Returning the Names 2025

For the third year in a row, the Russian Canadian Democratic Alliance organized the commemoration event “Returning the Names” — a day of remembrance for the victims of political repressions in the USSR.

We believe this is one of the most meaningful events of the year — a space of collective memory and shared reflection.
Memory is our responsibility, our task, and our only way forward.
We cannot avoid this work — we must go through it, and doing so together gives us strength.

During the event, we not only read the names of the victims of repression,
but also read letters from today’s political prisoners, written specially for Returning the Names.  We are deeply grateful to our colleagues who shared these letters with us — they reminded us that repression and the struggle for freedom are not only matters of the past, but also of the present.

There are two important days we mark in late October.

October 29 — the Day of Remembrance of the Victims of Political Repressions. On this day, we read aloud the names of those whose lives were destroyed by political terror.
October 30 — the Day of Political Prisoners. We mark the Day of Struggle for the Rights of Political Prisoners.

These two days are inseparably linked — remembrance and action, memory and solidarity. The day was established by soviet dissidents in the camps: they declared a hunger strike demanding better conditions and an end to repression. 

In just three decades — from 1930 to 1959 — millions passed through the GULAG system.  On these days, we honour the memory of those who were exiled, imprisoned, and executed under the Soviet regime and stand in solidarity with those imprisoned for their beliefs today.

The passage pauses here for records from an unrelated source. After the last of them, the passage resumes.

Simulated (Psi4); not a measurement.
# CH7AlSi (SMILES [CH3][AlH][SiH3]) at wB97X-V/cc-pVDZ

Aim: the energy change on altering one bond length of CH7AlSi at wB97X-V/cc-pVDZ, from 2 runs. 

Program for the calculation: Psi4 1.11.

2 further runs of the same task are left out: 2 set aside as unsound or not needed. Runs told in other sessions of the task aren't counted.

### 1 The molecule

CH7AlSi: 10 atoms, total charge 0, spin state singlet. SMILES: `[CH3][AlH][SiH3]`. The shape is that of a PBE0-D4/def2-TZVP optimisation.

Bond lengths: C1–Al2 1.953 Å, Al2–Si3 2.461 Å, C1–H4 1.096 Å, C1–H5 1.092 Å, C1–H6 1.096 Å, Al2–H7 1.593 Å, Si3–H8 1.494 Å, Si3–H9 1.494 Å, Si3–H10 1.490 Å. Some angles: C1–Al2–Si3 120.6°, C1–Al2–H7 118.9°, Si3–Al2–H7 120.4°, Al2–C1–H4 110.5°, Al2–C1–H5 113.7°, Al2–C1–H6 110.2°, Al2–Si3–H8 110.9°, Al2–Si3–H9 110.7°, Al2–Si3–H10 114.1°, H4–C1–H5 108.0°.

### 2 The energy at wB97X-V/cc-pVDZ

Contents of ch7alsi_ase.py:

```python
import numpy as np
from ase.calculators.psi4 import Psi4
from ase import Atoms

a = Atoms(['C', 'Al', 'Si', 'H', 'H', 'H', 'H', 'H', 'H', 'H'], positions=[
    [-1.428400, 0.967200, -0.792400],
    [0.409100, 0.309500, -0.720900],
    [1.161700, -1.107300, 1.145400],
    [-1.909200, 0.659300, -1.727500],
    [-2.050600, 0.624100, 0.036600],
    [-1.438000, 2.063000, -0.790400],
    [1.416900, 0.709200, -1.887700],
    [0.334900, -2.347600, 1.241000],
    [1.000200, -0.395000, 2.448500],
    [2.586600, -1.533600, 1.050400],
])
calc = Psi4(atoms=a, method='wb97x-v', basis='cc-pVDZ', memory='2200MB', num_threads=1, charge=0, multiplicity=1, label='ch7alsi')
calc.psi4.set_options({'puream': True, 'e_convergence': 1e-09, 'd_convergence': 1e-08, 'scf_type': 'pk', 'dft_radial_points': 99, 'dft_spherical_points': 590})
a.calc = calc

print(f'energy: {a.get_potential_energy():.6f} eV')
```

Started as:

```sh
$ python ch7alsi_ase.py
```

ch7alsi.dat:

By reading the names, we restore humanity to what was once reduced to statistics.
We must understand the scale of the tragedy — but also see the faces and fates behind the numbers.
The regime sought to erase these people from history, to silence and shame them, to make us forget.
But we gather to return their names, to keep alive the memory of those who were killed or forgotten.

We need freedom and memory — because one cannot exist without the other.

We thank everyone who joined us, who hears this call, and who continues this work of remembrance and solidarity.